Wired on Friday: At dinner in London recently, I sat next to an ex-Yahoo employee. His loyalty to his old company was rather moving: he talked excitedly about the amount of research and development they conduct, and complained bitterly about how Google got all the publicity. "Google sneezes, and the world writes it up," he complained.
These days, the headlines are more likely to read "Has Ailing Google Caught Deathly Illness?". The freshly-IPOed search engine still commands much of the media coverage, but has recently suffered from a series of very public missteps. And, among the many waiting in the company's wings, Yahoo appears to be recommandeering much of the attention.
To pick a handful of Google's errors (just from the last month): in the first week, Google announced its "Web Accelerator", a service that, it claimed, would speed up many users' internet access. A few days later, the brakes were stomped upon, and the service was withdrawn: one of the side-effects of using the Accelerator, it turned out, was lost webmail and files.
Last week, Google updated its "Toolbar" (a mini-application that provides Google-friendly options at the top of your Internet Explorer window).
The old toolbar included a feature, AutoLink, that had inspired outrage in one group of web designers, and which many petitioned to have altered.
The new toolbar determinedly maintained the same feature: certainly within Google's rights, but a little daring for a company that insists it will never "be evil".
Finally, last week, Google announced that its users would be able to personalise the Google front page with their own content. For those who select it, the feature does away with the uncluttered look of Google. No real mistake here. But the capability seemed reminiscent, like a limited version of My Yahoo, Yahoo's personalised portal that it introduced over nine years ago.
Indeed, in many ways, Google 2005 is beginning to look like Yahoo 1996. A successful IPO has led to a temporary wobbliness in direction, as the company seeks to replicate its singular success in several directions at once.

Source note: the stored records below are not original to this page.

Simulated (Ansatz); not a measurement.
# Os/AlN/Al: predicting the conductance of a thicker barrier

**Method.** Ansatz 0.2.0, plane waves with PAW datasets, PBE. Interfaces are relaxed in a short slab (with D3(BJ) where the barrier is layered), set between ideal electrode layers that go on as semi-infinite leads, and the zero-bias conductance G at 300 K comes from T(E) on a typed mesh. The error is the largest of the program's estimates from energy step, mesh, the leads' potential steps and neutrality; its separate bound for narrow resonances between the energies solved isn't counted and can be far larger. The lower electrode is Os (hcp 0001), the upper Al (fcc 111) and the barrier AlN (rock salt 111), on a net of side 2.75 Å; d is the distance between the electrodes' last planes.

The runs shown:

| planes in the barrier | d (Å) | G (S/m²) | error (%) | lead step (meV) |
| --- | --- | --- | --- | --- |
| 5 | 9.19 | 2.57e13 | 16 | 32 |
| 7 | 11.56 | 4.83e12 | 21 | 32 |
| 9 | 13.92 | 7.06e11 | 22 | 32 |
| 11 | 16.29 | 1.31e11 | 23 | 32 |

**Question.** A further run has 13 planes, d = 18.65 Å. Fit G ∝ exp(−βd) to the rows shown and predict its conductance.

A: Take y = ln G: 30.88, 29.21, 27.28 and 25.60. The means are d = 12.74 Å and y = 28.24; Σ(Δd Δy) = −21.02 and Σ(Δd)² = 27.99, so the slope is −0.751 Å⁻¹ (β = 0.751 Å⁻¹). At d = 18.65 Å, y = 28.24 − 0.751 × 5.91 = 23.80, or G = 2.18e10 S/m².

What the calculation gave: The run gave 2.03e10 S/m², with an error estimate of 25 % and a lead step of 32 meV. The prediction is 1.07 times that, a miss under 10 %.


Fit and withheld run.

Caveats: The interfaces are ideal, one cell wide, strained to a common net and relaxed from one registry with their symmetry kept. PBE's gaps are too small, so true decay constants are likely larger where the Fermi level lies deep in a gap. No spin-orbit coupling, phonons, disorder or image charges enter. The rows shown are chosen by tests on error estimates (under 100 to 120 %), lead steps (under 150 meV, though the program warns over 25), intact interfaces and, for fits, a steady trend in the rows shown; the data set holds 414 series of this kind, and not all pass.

Ageing underdog Yahoo, on the other hand, has recently hit a string of critically praised projects. Last week in the US, it launched Yahoo Music Unlimited, a $5 per month subscription music service which many critics feel is the first genuine competition iTunes has felt in the music download market. On the geekier front, in March it introduced Yahoo Search Web Services - a toolkit for developers wanting to write their own applications around the company's search engine.
The support was acclaimed as being a lot friendlier than Google's equivalent service: particularly galling, as Google was the pioneer in providing easy hooks for third-parties to connect to its databases.
So what is Yahoo doing right, and Google so wrong?
Although it might annoy my dining partner, much of Yahoo's success right now comes from that lack of publicity. Yahoo can research in quiet, learning from Google's trailblazing mistakes. While the market leader leads the technological advances, Yahoo can carefully pick and improve upon the winners. Yahoo's slow-moving nature means that it mulls longer than rivals, and with Google in the lead, it has the time.
The Yahoo Music Unlimited project is the result of both cherry-picking some of the best developers from previous experiments in music-sharing, and careful negotiation by Yahoo's Hollywood-friendly CEO, Terry Semel, ex-Warner Bros chairman. Subsidised by the stable profits of the rest of the Yahoo operation, it significantly undercut its rivals.
Two years in the making, Music Unlimited's launch came largely out of the blue, at least for consumers. The truth was, the existence of the product was fairly well-known within industry circles.
Which brings up another advantage: Google is notoriously secretive while Yahoo doesn't have to be. Its very size can hide vast internal projects.
The very impenetrability of Yahoo provides a market advantage. As the past month has shown, it's very hard to soft-launch a Google product. Despite the company's insistence that some products are "beta" and therefore not to be relied upon, many users trustingly throw themselves into novel Google releases, with nasty results.
And even though Yahoo doesn't pursue secrecy, it's hard to peer into the multinational. Compared to Google's simple business model, it's difficult to discern, as an outsider, which bits of Yahoo make the money. But make money it does - over $800 million (€637 million) in profits last year. (Although admittedly $300 million of those profits were gained by selling Google stock.)
Ultimately, Yahoo's advantage comes from at least five years of boring dependability. Investors, reporters, and occasionally the first-adoptor users that Google has courted for so long are all far more skittish - and they project that nervousness upon their favourite company. Google is a mini-boom all of its own, and everyone is now waiting for it to fail.
In many ways, this is all about publicity. Perhaps it is a shame that such fashions are as important to market success as they are. But Yahoo does well from its position in the shadows, and Google isn't doing too badly out of its limelight positioning either.
As Google struggles to look mature enough in front of so many eyes, the well-heeled newcomer will remain unsure of where to place its footing.
However, it will survive the attention: Yahoo did.